Northampton Notable, John Custis IV photos and information can be found in the Northampton County Administration building.
The exhibit "Northampton Notables: John Custis IV," in the Northampton County Administration building gives this information about John Custis IV:
John Custis IV was born at his family's ancestral home, "Arlington," on Plantation Creek, in August of 1678. He was the son of John Custis III, a member of the Governor's Council in the British Colony of Virginia, and Margaret Michael, also of Northampton County. He was the grandson of John Custis II, a prominent figure in Northampton County politics and affairs of state during the Colonial period. "Arlington" was the place where Virginia's Governor William Berkeley took refuge during Bacon's rebellion in 1676.

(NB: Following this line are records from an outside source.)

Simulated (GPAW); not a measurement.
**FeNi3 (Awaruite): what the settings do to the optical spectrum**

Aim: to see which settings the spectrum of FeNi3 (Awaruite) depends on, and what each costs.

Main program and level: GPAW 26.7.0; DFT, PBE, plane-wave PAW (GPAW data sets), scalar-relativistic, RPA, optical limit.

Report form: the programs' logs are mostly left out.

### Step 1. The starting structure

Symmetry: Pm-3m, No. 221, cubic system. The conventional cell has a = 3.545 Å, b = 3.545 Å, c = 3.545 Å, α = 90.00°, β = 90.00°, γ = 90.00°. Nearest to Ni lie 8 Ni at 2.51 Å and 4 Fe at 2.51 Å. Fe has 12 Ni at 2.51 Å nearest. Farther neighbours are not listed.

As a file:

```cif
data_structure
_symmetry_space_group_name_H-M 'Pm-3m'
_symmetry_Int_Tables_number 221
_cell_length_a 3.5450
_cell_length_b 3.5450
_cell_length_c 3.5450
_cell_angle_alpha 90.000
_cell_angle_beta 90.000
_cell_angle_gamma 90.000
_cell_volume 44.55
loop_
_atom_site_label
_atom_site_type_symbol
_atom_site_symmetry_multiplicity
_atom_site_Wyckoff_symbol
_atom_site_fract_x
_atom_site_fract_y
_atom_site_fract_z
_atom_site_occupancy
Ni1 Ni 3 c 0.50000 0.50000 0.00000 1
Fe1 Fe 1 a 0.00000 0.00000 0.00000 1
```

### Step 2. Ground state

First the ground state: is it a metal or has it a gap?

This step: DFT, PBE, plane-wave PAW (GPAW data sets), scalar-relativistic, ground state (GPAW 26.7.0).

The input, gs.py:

Cusits IV was a justice of the peace for Northampton County and, for a brief time, represented the County in the House of Burgesses. In 1727, he was appointed to the Governor's Council in the British Colony of Virginia, where he served for twenty-two years.
John Custis IV died on November 14, 1749. Per his request, he was buried at "Arlington." His instructions to his son, Daniel Parke Custis, (on pain of being cut off with only one shilling), were to inscribe his marble tombstone with this infamous wording:
Under this marble Stone lyes the Body
Of the Honorable John Custis, Esquire,
Of the City of Williamsburg, Parish of Bruton.
Formerly of Hungars parish on the Eastern Shoar of
Virginia and County of Northampton the
Place of His Nativity.
Aged 71 Years and yet lived but Seven Years
Which was the space of time He kept
A Bachelors Home at Arlington
On the Eastern Shoar of Virginia.
This inscription put on this Stone was by
His own positive orders.
The only surviving son of a famously quarrelsome couple, Daniel Parke Custis was the first husband of Martha Dandridge, who later, as a widow, maried General George Washington. The "Arlington" mansion on the Potomac River, closely associated with the Custis and Lee families and now the site of the Arlington National Cemetery, was named for the original "Arlington" in Northampton County by General Washington's step-grandson and adopted son, George Washington Parke Custis.